The Mudcat Café TM
Thread #156239   Message #3684197
Posted By: Teribus
10-Dec-14 - 07:33 AM
Thread Name: BS: I am not an historian but........
Subject: RE: BS: I am not an historian but........
That's fine. I was just letting the current discussion know that it was not only Keith who dismissed inconvenient first hand accounts as lies."

I have dismissed one anonymous GUEST's story as a fabrication and gave my reasons for believing it to be so.

"The context was a first hand account supplemented by information from a '50 years on' documentary."
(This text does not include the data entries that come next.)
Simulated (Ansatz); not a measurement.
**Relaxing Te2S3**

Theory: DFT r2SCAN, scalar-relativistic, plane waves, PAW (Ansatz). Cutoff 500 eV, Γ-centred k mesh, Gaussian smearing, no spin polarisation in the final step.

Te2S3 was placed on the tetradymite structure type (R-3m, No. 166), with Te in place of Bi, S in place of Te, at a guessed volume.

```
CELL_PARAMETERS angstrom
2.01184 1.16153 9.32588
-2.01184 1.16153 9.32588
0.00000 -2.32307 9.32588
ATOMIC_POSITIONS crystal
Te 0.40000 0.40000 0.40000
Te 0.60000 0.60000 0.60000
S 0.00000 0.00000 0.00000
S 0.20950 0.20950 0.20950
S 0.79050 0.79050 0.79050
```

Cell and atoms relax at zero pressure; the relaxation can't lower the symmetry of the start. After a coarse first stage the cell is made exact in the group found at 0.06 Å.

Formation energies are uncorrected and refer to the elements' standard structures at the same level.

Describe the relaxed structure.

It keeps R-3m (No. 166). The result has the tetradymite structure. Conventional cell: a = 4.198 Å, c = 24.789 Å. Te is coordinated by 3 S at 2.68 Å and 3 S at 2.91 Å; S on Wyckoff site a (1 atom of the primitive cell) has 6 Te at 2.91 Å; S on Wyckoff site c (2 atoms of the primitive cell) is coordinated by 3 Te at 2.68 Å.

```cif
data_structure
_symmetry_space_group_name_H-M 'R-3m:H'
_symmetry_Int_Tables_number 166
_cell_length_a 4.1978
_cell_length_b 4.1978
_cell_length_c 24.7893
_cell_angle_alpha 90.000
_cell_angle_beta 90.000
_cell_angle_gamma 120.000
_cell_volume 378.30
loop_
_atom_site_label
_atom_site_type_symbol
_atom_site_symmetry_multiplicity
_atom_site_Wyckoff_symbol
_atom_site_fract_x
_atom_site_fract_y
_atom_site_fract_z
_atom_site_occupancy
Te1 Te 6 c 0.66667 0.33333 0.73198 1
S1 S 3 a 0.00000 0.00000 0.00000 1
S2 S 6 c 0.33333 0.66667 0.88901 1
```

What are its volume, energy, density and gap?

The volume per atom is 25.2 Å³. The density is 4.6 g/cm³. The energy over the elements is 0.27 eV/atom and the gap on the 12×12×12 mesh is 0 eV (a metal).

A 50 years on documentary still considered to be the best documentary on the Great War ever made and littered throughout with interviews with men who had participated in the various actions who gave their first hand accounts - first hand accounts that were at total variance to the feelings expressed by anonymous GUEST's relative. He asked what the people who took part in the Great War thought - I directed him to the documentary.

"Ask the people who would have said "where is the RAF" while on the beaches what they would say after seeing an account of the full story.

And when do you think that they would have got that story? How long after the event? My take on it would be quite a long time after as the british Government in June 1940 would not be too keen on advertising how many fighter aircraft and pilots they had lost to the enemy.

"Ask the soldiers interviewed by 'embedded' reporters during the Falkland's conflict who complained about the lack of air support when being bombed what they would say afterwards they knew how the Harriers were being used."

In the Falklands the ground troops exposure to aerial attack was extremely slight, Argentine air attacks concentrated more on anti-shipping strikes. The most serious incident being the attacks on the Sir Galahad and Sir Tristrum - Had the Officers commanding the Household Troops embarked on those vessels followed the advice given them by their Royal Marine Amphibious Warfare Liaison Officer then there would have been no losses at all in Bluff Cove. All through the Falklands War the troops on the ground knew that if they called in for ground support (Fast Jet or NGS) they got it. Over half of the Argentine ground attack aircraft were taken out on the ground and they played little or no part in the battle.